Wed, Nov 09, 2005 - Page 1 News List

France orders emergency curfews


France's Cabinet authorized curfews under a state-of-emergency law yesterday, in an extraordinary measure to halt the country's worst civil unrest in decades after violence raged for a 12th night.

Rioters in the southern city of Toulouse ordered passengers off a bus and then set it on fire and pelted police with gasoline bombs and rocks. Youths also torched another bus in the northeastern Paris suburb of Stains, national police spokesman Patrick Hamon said.

On Monday, Prime Minister Dominique de Villepin said police reservists would be deployed as reinforcements to help end the rioting that has spread from Paris' suburbs to over 200 cities and towns -- bringing the total deployment to 9,500. After the Cabinet authorization, local officials "will be able to impose curfews on the areas where this decision applies," President Jacques Chirac announced. "It is necessary to accelerate the return to calm."

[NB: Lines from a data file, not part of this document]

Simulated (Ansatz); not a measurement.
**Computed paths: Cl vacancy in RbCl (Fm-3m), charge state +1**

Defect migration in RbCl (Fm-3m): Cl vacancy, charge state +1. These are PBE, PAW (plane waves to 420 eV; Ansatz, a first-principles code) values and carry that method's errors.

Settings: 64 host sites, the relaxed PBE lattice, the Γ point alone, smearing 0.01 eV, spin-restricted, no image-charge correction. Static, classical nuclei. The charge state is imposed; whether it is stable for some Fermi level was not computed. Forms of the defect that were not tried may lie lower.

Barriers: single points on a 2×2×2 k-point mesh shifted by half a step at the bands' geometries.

The decree allowing curfews were to become effective at midnight yesterday, government spokesman Jean-Francois Cope said, adding that there would be an initial 12-day limit to the state-of-emergency measures.

Nationwide, vandals burned 1,173 cars overnight from Monday to yesterday compared to 1,408 vehicles a night earlier, police said. A total of 330 people were arrested, down from 395 the night before.

"The intensity of this violence is on the way down," National Police Chief Michel Gaudin told a news conference, adding that there were "much fewer" attacks on public buildings, and fewer direct clashes between youths and police. He said rioting was reported in 226 towns across France, compared to nearly 300 the night before.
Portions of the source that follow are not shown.